1AU (astronomical unit) is the mean distance between Sun and Earth which equals to neary 150 million kilometers or 93 million miles. The speed of light in astronomical units is 173.145AU per day.

The system has a high proper motion that will take it next to Beta Centauri in about 4000 years as observed from Earth's vantage. Beta Centauri, 'Hadar', is a different star, some 500 light-years further away.


Possibility of More Planets

Hypothetical planet for Toliman A (tap to enlarge)

Theoretically, Alpha Centauri could harbour more planets, either orbiting close to A or B or in wide distance around AB. In the latter case, planets could not sustain life as we know it because they would be too far away from the stars, thus without a constant source of heat. Nevertheless, the Kepler space telescope has found circumbinary planets, such as Kepler-16b. In order to sustain liquid water, a planet around A needs to orbit in 1.25AU, about halfway between Earth and Mars. Since B is cooler and less luminous, a planet here would need to orbit in 0.7AU, comparable to the distance of Venus. Although a planet around Proxima is not likely, its warm zone is around 0.04AU, resulting in a period of circa 8 days. In such proximity, a planet would be exposed to extensive radiation and flare outbursts, eliminating any hope for existance of life.


System Overview

Toliman AToliman BProxima
Magnitude-0.01+1.3311.05
SpectrumG2VK1VM5.5V
Mass1.1SU+0.907SU0.123SU
Radius1.227SU0.865SU0.141SU
Luminosity1.519SU0.5SU0.0017SU
Rotation22 d47 d83.5 d
SU = Sun units


Binary Orbit



Inclined and true orbits of Alpha Centauri AB. For simplicity, the position of A is fixed, while actually the stars rotate around their common center of gravity. The green circles mark the approximate habitable zone, the range within which liquid water can exist.
Original chart courtesy Wikipedia.



The Stars -- "in English"

On a clear night away from air and light pollution, we can see over 6000 stars with the naked eye while virtually travelling through the past.

Stars lie far away from us out there in space at distances that can no longer be represented in conventional units of distance, such as miles. For this reason, we measure celestial distances in years that visible light requires to travel from a star or other objects - namely in "light-years". The closest star to our sun shines 4.4 light-years away in the constellation of Centaurus. The light of this star (commonly named Rigil Kent or Toliman) that we are seeing at present travelled 4.4 years. In other words, we are seeing the star as it was 4.4 years ago, thus looking into the past.

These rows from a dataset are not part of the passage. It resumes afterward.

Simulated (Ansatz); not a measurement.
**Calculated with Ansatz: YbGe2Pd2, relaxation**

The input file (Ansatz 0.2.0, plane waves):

"Betelgeuse", the primary star of the popular constellation of Orion, is over 420 light-years away, in that we are looking at light that is 420 years old. It began its journey through space roughly in the year 1590 or 20 years before Galileo Galilei discovered the major moons of Jupiter with his self-made telescope.

The asterism, we call the Summer Triangle is composed of the stars Vega (Lyra), Altair (Aquila) and Deneb (Cygnus). Vega is 25.3 light-years away, while Altair is nearer by at 16.8 light-years. The interstellar distance between the two is 14.8 light-years. If observed from Altair, Vega shines as bright as Sirius, the brightest star in our sky or approximately five times brighter than observed on Earth.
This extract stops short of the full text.